Monday, June 15, 2009

On math, logic, and the simple ability to think and reason

Sorry, no spanking. I was looking in an old text today, and came upon this again. I've always liked this story. Just imagine the reasoning that went into this whole process, and, simply doing the math alone! I know many high school, as well as college students, who still don't get it, even when it's explained how he did it.

In Egypt, around 200 B.C., the Greek Eratosthenes correctly estimated the circumference of the earth.
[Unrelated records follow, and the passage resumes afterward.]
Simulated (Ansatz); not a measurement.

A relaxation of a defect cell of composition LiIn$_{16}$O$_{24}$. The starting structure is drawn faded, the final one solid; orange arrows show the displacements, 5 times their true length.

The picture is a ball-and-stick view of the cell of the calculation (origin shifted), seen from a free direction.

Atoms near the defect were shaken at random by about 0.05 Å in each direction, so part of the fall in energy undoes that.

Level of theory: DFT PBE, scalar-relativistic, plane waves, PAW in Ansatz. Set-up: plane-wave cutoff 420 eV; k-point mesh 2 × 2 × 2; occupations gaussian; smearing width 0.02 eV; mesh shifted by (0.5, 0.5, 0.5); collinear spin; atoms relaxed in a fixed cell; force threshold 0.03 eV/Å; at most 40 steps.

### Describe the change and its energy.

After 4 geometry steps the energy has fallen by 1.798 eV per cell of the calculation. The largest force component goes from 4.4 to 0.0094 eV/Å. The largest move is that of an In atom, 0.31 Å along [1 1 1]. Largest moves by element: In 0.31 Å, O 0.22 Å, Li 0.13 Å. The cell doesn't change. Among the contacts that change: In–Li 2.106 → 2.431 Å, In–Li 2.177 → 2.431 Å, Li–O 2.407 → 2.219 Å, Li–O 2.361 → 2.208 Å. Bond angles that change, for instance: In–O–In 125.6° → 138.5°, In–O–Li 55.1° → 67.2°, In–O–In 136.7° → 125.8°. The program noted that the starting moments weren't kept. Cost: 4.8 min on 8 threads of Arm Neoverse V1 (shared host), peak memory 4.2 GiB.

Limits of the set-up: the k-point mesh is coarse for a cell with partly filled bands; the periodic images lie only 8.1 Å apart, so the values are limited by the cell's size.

On the longest day of the year, when at high noon the sun's rays hit the water at the bottom of a deep well in the city of Syene, Eratosthenes measured the length of the shadow of a tall obelisk in the city of Alexandria, which was about 800 km to the north.

Because he knew the distance between the two cities, and the height of the obelisk, he was able to employ the principals of Euclidian geometry to correctly estimate the circumfrence of the earth.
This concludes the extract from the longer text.